Coastal Hiking Trail – Blaauwberg Nature Reserve
Blaauwberg nature Reserve is a hidden gem along the Western Seaboard
This blog post is very similar my post on the Tygerberg Nature Reserve.
If you had to ask most Capetonians about a nature reserve in the Big Bay area, near Table View, I can guarantee you that you will probably get a blank stare in return.I had also never really heard the Blaauwberg Nature Reserve or that it had any hiking trails, which is crazy because we have lived in the Western suburbs for the past 6 years. There are 2 hiking trails on the reserve, one of which is open to the public while the other one can only be hiked on the last weekend of each month under the guidance of one of the committee members of the Friends of the Blaauwberg Conservation Area (FoBCA).
- The Coastal Hiking Trail (4.4 km)
- The Two Hills Trail (6.5 km)
How to get there
There are road signs indicating the way to the reserve along Otto du Plessis Drive. From Marine Circle in Table View travel along Otto du Plessis Drive towards Melkbosstrand. Continue travelling straight over two traffic circles and passed Eden on the Bay (on the left) and the Seaside Village Shopping Centre (on the right). Approximately 1.4 km further along you will see the Eerstesteen resort turn off on your left hand side.
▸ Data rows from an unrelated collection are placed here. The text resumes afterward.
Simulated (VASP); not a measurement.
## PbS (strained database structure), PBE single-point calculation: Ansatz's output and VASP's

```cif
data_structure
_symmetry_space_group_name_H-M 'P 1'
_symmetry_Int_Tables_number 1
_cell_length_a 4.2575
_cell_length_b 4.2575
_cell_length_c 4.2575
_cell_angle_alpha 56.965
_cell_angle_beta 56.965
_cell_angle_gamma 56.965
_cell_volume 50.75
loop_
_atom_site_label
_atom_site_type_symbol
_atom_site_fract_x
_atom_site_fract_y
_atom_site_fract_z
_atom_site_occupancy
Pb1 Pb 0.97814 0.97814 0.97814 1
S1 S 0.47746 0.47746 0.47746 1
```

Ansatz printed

The trail starts at the following coordinates:
S 33⁰ 46.629′ E 018⁰ 27.026′
Opening Times and contact information:
The opening times of the Blaauwberg Nature Reserve for hiking are:
Monday to Sunday: 08h00 – 19h00 [Nov – Apr]
Monday to Sunday: 08h00 – 17h00 [May – Oct]
The entrance fee (August 2017) for a adult is R15 and for children is R8. Pensioner are also charged R8. A vehicle fee of R23 is also charged if you want to park your vehicle inside the reserve.
For general enquiries contact 021 444 0454
You can email the Friends of Blaauwberg Conversation Area to arrange to take part in the Two Hills Trail.
No dogs are allowed in the reserve or on either of the two hiking trails.
The Speedy Review
The Coastal Hiking Trail was a very enjoyable walking trail through the coastal region of Big Bay. It was a very easy trail to walk with no hills to climb up or valleys to descend into and is perfect for the whole family to enjoy. It is also a great place to go trail running in the Western Suburbs. It is exposed to the elements though so you would need to dress with the prevailing weather in mind.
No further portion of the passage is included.